Only 2 options should get echo

vinpkl · September 26, 2012, 6:14pm

hi all

there are 2 products inserted in my cart table.

product 1094
product 1095

i want to echo the “message” according to their existence in the cart table.

but my code echos all 4 messages.


<?
$qry = "select * from cart_table";
$result = mysql_query($qry);
while($row=mysql_fetch_array($result))
		{
							 
			if($row['product_id'] == 1094)
			{
			echo "1094 is already there";
			}
			
			if($row['product_id'] != 1094)
			{
			echo "1094 is not there";
			}
								 
			if($row['product_id'] == 1095)
			{
			echo "1095 is already there";
			}
			
			if($row['product_id'] != 1095)
			{
			echo "1095 is not there";
			}
							 
		}
?>

out of 4 only 2 message should be displayed

vineet

wonshikee · September 26, 2012, 6:57pm

Why should the “____ is not there” message be displayed? There is nothing in this code that checks the WHY. Once that’s resolved (and the code updated correctly) it will only display 2/4 at any given time.

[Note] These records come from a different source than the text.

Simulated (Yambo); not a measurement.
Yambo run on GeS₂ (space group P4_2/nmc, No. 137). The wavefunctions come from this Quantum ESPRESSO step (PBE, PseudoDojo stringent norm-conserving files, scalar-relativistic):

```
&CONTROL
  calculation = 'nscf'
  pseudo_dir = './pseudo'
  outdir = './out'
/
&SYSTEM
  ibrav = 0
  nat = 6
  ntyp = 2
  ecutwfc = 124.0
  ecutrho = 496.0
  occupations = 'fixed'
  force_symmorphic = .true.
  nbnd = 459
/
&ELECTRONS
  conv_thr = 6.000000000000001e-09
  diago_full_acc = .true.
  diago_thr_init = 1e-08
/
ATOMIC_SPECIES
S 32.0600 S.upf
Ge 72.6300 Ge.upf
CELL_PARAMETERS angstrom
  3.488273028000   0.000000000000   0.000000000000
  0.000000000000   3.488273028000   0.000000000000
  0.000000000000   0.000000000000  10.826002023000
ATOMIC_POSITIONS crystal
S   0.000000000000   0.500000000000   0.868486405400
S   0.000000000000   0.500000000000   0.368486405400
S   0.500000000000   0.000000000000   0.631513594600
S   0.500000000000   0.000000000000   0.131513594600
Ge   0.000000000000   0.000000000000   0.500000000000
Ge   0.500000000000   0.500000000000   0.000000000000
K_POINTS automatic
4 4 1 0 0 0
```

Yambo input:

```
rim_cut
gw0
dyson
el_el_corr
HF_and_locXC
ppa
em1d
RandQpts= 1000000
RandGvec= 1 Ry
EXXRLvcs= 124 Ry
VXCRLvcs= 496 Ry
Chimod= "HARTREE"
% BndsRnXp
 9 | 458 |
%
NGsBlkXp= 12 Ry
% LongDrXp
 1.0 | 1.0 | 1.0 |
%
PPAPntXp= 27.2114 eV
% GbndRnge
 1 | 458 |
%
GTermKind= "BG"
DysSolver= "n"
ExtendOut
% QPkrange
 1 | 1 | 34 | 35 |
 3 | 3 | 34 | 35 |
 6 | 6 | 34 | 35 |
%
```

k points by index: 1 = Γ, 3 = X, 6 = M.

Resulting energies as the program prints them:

vinpkl · September 26, 2012, 7:07pm

hi wonshikee

when a product is added in the cart table then its product_id gets added

so i am checking if the product_id=1094 doesnt exists then the message should say “1094 is not there”

vineet

Cups · September 26, 2012, 7:08pm

Why not just select the fields you need from the outset?


$tgt = array(1094, 1095);
$qry = "select product_id from cart_table where product_id IN (".join(',', $tgt).")";


 // echo $qry; // debug

// spoofing your result set
$rows[0]['product_id'] = 1000;
$rows[1]['product_id'] = 1094;

foreach( $rows as $row ){
  if( in_array($row['product_id'], $tgt ) ) {
    echo $row['product_id'] . " is in the table";
  }else{
    echo $row['product_id'] . " is NOT in the table"; 
  }
}

cpradio · September 26, 2012, 7:27pm

Edit:

Seems several others have posted along these lines too, this just explains why your original code is flawed, with a bit of logical thinking

Look at your logic and think it over again.

First let’s consider the fact that you can simply your IF statements to

            if($row['product_id'] == 1094)
            {
            echo "1094 is already there";
            } else {
            echo "1094 is not there";
            }

            if($row['product_id'] == 1095)
            {
            echo "1095 is already there";
            } else {
            echo "1095 is not there";
            }

Now what if your cart_table contains the following product_ids: 1094 and 1095

When you loop through your records, you can easily see why it prints out all 4 messages. First record will produce 1094 is there and 1095 is not there, Second record will produce 1094 is not there and 1095 is there.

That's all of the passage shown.